«NOAA Environmental Data Management Framework NOAA is, at its foundation, an environmental information generating organization. Fundamental to ...»
2.5.1. Infrastructure NOAA infrastructure involved in environmental data management includes the observing platforms and systems themselves, data collection and processing systems, the archival data centers (NCDC, NGDC, NODC) and their associated systems for data ingest, storage and stewardship, other NOAA centers of data, dedicated data links such as the WMO Global Telecommunication System (GTS) and Satellite Broadcast Network (SBN), general-purpose network infrastructure, high-performance computing systems, and other computing resources. NOAA partners also operate infrastructure for data that NOAA may ingest.

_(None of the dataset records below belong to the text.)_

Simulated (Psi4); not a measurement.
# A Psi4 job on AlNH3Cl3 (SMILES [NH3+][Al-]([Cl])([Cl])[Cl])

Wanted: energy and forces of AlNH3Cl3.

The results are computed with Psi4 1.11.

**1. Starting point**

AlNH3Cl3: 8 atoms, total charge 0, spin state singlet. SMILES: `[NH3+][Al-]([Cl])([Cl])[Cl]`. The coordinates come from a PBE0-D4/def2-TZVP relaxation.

These infrastructure components are expensive to acquire and maintain. Costs can be reduced over the long term by avoiding project-specific systems built from scratch. Instead, gradual adoption of commodity hardware and software, and the establishment of enterprise systems that provide functionality for multiple projects or the entire agency, are preferable. Adoption of interoperability standards (see Section 2.4) will support and simplify information exchange among NOAA systems and between NOAA and external data providers. Costs may be reduced by using commercial or NOAAoperated Cloud services (shared, pay-as-you-go information technology (IT) resources such as storage, processing, or software that can be scaled up or down based on demand). * 2.5.2. Service-Based Approach NOAA environmental data must be available to users both inside and outside of NOAA. It is more efficient to make a given dataset accessible from a single authoritative source than to have users download, maintain, and possibly redistribute multiple copies, because the timeliness and accuracy of duplicative collections becomes increasingly uncertain. NOAA data and metadata should therefore be delivered through services -- that is, through web-based interfaces that can be invoked by software applications. These services can offer functions such as searching for data, retrieving a copy or a subset of data, visualizing data (e.g., producing a colored map or a time-series graph), or otherwise transforming data (e.g., converting to other formats or other coordinate systems). Rather than establishing vertically-integrated "stovepipes" that only provide services for specific users and customers, a shared-services architecture, as illustrated in Figure 4, is recommended.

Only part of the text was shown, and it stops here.